Do you abandon your writing projects?
At least, temporarily?
I’ve written about this a bit before, but I wanted to get into it more today.
Some people will tell you to always finish what you started and never abandon anything.
I’m going to tell you something different.
Specifically, how and when I find it okay to abandon manuscripts (with plans to return to them later).
Once upon a time, I wrote a novel. I wrote it and rewrote and rewrote it so many times, soon five years had gone by and I’d never written anything else. Just this same book over and over and over again. I wanted it to be perfect, you see.
It wasn’t perfect, and it’s still not perfect, and it’s still not published. Why? Because I spent too much time on it without getting any objectivity from it. And I refused to concede defeat; this was my first novel. My baby. I persisted.
But–I shouldn’t have.
Fast forward a few years. I started writing a novel now known as “The Play Story”. I got about 10,000 words in, got stuck, had this shiny new idea calling to me–and I answered the call.
Then I got stuck on that shiny new idea, went back to The Play Story, and finished the draft. And (though it’s still early) I dare say, that one’s pretty good.
Would I have gotten the same results by powering through that manuscript? I’m not sure. Perhaps. But I believe the break was beneficial.
So how do you know if you should power through and finish the draft, or take a break from it?
I would take a break if:
1. You have manuscript-block that lasts longer than a few days. This is different from generalized writer’s block. Writer’s block is when you can’t write anything. That happens to me, sometimes for a few hours, sometimes for a few days. This is how I deal with writer’s block. When I’m having manuscript-block, it means I can’t figure out how to move on with the particular story at hand. And in the meantime…
2. You’re dreaming of another story. My two best works so far have come when I abandoned something else mid-draft because those two new ideas were calling to me. Is it good to constantly get distracted by shiny new idea syndrome? No. You need to finish something. But when sitting down to work on one project is torture while sitting down to draft something else is rainbows and unicorns, I find it most productive to follow my instincts.
3. You’re no more than halfway through the story. All my abandonments have occurred well before the climax. Does that mean you can’t abandon a story mid-climax and successfully return to it? I don’t think so, but when you have that much of it down, my opinion is that you should power through and finish, then take a break and fix it in edits. You’re so close! Just get through it before taking your mind off of it for awhile.
To go along with this: what not to do when taking a break from a project:
1. Don’t stop writing. For more than a week, at least (or even a month, if you’ve just written for a long long time, but I generally don’t stop for more than a week). Taking a break and doing nothing generally leads to more doing nothing. When I stop, I move onto something else (ideally something completely different, i.e. I did mystery, contemporary, fantasy, contemporary, or I’ve switched from past tense to present tense, third person multi-POV to first person single-POV. I find working on the same style thing doesn’t work well for me.) But above all: Write, write, write.

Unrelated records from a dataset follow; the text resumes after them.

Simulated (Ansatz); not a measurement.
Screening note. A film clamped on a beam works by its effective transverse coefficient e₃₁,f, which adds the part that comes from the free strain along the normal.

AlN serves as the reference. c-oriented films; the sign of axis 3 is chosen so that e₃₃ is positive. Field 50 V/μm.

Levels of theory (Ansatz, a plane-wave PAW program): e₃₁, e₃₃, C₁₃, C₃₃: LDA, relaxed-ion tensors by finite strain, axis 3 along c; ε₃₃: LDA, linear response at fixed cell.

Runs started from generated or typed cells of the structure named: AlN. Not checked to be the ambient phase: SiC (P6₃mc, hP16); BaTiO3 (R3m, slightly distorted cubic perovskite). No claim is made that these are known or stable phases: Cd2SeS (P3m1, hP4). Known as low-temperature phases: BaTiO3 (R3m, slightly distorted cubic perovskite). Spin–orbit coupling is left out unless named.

2. Don’t abandon everything you’ve ever written. If you fall into a pattern of abandoning everything, that’s a problem. No one’s going to publish an incomplete story, no matter how good it is.
3. Don’t beat yourself up. I’ve mentioned this before, but all writing advice is subjective. Do what works for you. I worked on that first novel for so long because I’d read advice that told me to finish what I started keeping working on it persist no matter what. It took me a long time to realize that that advice wasn’t right for me. And it took me just as long to stop feeling bad about the fact that I had unfinished drafts sitting around. In that vein…
4. Don’t follow my advice if it doesn’t work for you. I share this advice because it did work for me, and chances are there are people out there it will work for, too. But I don’t believe it will work for everyone. Some people function better finishing what they started all in one go. And that’s great.
How about you? Do you abandon things midway and return to them later, or do you have to finish what you started? Let me know!